Let $ \overline{\mathbb{C}} = \mathbb{C} \cup \{\infty\}$ be the one-point compactification of $\mathbb{C}$. We know that in $\mathbb{C}$, every euclidean line is of the form
$$ \beta z + \overline{\beta} \overline{z} + \gamma = 0 $$ where $ \beta \in \mathbb{C}$ and $ \gamma \in \mathbb{R}$. Let us $L$ be the set of solutions of the equation above in $ \overline{\mathbb{C}} $. My question is that why $ \infty \in L $?

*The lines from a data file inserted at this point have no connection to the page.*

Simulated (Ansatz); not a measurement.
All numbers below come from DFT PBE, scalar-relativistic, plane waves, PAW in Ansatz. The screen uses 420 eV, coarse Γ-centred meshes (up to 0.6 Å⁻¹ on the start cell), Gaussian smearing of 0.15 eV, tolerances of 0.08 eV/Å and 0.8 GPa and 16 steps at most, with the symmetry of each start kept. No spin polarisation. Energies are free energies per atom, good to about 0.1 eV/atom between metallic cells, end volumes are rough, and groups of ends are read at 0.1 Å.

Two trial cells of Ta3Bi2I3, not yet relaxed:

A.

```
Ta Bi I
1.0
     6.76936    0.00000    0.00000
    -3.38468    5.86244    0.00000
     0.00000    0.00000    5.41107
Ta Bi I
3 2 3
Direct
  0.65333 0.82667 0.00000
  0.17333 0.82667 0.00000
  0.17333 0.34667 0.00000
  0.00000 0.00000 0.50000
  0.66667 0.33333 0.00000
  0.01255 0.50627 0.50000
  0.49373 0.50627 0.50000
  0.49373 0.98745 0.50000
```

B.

I know that we can construct a sequence $\{a_n\} \subset L \cap \mathbb{C}$ in the way that $ |a_i| $ s become greater and greater, and therefore become closer to $\infty$, and we can show that $\infty \in \overline{L}$. But from there on, I don't know how to prove $ \infty \in L $. I aimed to prove that $L$ is closed, but I didn't succeed. Also our professor remarked that $ \overline{\mathbb{C}}$ is compact. From the compactness of $ \overline{\mathbb{C}} $ I can just conclude that for any open cover $ \{ \mathcal{O}_i\} $ of $ L \cap \mathbb{C} $ there's a finite subcover $ \{ \mathcal{O}_{i_j}\}_{j=1}^n$ such that $ \infty \in \{ \mathcal{O}_{i_j}\}_{j=1}^n$. Also it was noted that $ L \cap \mathbb{C} $ is continuous, but I couldn't see how that might be helpful (also I wasn't sure what he meant by continuous, because I'd just seen continuity as an attribute of functions, and had not seen it for sets).